Keep in mind; not all exchanges are willing to accept USD or cash out in USD. Many Western exchanges will operate only in Euros, whereas the Japanese and Chinese exchanges will operate only in yen and yuan respectively—there’s no way to get around this other than to exchange your USD for these other fiat currencies if you want to trade on these exchanges, which isn’t usually worth the trouble.
You’ll want to have accounts on at least a couple of exchanges. Sometimes there can be small variations in pricing from exchange to exchange, and you can take advantage of these arbitrage opportunities only if you have multiple accounts and multiple wallets which can accommodate the transactions.
For you to use exchanges, you’ll need to understand how to use a cryptocurrency wallet. Most exchanges have a wallet associated with your account where your coins remain, but they’ll also prompt you for a private wallet address on your hard drive or elsewhere in the cloud.

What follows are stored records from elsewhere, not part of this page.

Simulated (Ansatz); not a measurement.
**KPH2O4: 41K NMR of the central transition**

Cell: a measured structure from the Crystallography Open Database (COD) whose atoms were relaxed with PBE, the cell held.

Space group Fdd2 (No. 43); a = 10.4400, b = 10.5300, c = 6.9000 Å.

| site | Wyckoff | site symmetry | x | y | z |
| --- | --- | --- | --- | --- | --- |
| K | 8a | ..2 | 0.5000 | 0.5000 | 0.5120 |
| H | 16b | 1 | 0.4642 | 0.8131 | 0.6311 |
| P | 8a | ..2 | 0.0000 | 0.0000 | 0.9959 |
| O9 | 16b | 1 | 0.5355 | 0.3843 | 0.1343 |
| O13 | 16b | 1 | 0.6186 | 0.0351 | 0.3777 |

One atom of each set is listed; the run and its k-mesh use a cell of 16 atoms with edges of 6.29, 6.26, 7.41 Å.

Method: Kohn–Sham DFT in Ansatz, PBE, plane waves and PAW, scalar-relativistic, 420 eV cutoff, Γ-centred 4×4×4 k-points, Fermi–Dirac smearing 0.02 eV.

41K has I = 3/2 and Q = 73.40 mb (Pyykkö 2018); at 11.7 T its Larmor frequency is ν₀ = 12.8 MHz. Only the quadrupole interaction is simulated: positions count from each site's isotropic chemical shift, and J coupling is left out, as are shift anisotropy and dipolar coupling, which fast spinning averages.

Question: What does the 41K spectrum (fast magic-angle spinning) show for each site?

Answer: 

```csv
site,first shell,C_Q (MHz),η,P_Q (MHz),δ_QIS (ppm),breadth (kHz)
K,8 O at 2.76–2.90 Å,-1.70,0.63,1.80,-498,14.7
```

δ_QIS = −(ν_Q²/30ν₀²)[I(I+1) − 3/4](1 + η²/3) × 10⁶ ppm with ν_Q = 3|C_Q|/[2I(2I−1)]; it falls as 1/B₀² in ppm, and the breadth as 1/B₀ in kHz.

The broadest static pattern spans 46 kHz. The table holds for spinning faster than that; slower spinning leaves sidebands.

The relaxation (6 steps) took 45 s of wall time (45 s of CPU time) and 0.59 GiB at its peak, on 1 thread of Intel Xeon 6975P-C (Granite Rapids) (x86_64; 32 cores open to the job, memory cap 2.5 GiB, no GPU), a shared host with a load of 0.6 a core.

Think of a wallet as a locked bucket to keep your cryptocurrencies. You can only store cryptocurrencies of the same kind in a given wallet, so no mixing Bitcoins and Litecoins into the same spot. You can make as many wallets as you want. All transactions interact with your wallet, whether it’s the wallet associated with your account on the exchange or your wallet sitting on your hard drive.
Wallets are also features that can be publicly accessible for various purposes. If you decide to invest in one of the less traded coins, you’ll probably encounter concepts like trading fees, which will deposit in certain wallets owned by the exchange after each trade.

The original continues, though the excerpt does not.